While we were busy celebrating the purification of the world and preparation for planting and birthing the spring clutches of agricultural animals, we might as well throw in human babies as well, right?  So, all of the celebrations about purifying the land and body were lumped in with the Lupercalia.  The final day of Lupcalia was recognized as the Februa.

Lupercalia involved young men of the city running around the city walls.  It wasn't a race so much as it was just a tradition.  All of the women of the city who were pregnant or who were hoping to be pregnant, or who might get pregnant, lined up along the streets and the course of the run, holding out their hands.  The youths running through the streets and around the walls struck the waiting ladies' hands with thongs made from the skin of the goats sacrificed in the name of Lupercus (because wolves like eating goats and sheep--get it!?!?).  This would then bless the women of Rome with ripe, fertile uteri, ready to be impregnated.  It was also to help ease the pain of childbirth and to make sure healthy babies were born, so it wasn't all just foreplay.

As Christianity took hold in the Empire, the Lupercalia was frowned upon (as were most pagan rituals); it was essentially phased out by the fourth century.  There is no real proof, but given the church's predilection toward placing "major" Christian feasts and holidays around popular pagan rituals, there is a chance that the Saint Valentine story was retconned so that he conveniently died during the middle of the Lupercalia.  Here, instead of celebrating a guy with furry goat legs, let us celebrate a man who may not have existed and who was martyred for performing these Christian weddings.  Killing goats, bad; beheading peaceful men, good.

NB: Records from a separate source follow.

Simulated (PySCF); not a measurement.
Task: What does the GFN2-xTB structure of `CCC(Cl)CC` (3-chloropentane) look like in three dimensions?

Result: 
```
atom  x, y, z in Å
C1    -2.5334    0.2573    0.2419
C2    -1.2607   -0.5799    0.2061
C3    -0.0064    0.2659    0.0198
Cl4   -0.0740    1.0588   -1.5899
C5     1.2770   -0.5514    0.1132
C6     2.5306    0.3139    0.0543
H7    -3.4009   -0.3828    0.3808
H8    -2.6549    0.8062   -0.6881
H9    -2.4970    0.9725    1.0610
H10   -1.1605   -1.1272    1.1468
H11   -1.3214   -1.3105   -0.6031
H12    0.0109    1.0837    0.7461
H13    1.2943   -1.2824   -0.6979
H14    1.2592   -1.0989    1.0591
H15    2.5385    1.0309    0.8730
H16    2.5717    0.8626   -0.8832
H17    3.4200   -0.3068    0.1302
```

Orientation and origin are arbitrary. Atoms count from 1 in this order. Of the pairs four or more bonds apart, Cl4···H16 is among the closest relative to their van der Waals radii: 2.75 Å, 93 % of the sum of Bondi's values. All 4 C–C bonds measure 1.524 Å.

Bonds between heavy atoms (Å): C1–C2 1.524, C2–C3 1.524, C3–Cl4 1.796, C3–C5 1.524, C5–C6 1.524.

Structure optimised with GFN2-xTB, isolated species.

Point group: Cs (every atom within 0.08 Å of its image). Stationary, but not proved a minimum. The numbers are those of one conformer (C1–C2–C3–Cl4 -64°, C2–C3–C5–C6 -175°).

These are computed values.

As someone who grew up in northern climes, we didn't start thinking about such things as planting and such until much later in the year.  February was always pretty harsh--it was cold, snowy, and there was a lot of flu and colds going around.  Maybe, for the folks in the south, Februus and his prepping the land for planting season makes sense, but for those in the frigid north, Febria is more appropriate.

Either way, these days February usually invokes images of cold and snow, which provides a perfect backdrop for today's Latin lesson:

Quoniam figeo, tremo!
Pronounced:  "Kwo-nee-ahm fri-gay-oh, tray-moh!"

Shaky translation in the hovertext

As if on cue, the master prognosticators of the area have told us to be ready for snow over the weekend.   It's not supposed to be much, which means that the mass panic will be somewhere short of riotous stampedes in the street, but with minor bouts of teeth-gnashing and wailing.  Thank God no one has decided to name this "winter storm".  Regardless, stay safe, stay warm, and brew up an extra pot of coffee.  I might drop in for a visit.


Scope said...

I just linked to one of my favorite pictures ever.

And I always say that in Chicago, spring really starts on a different saint's day.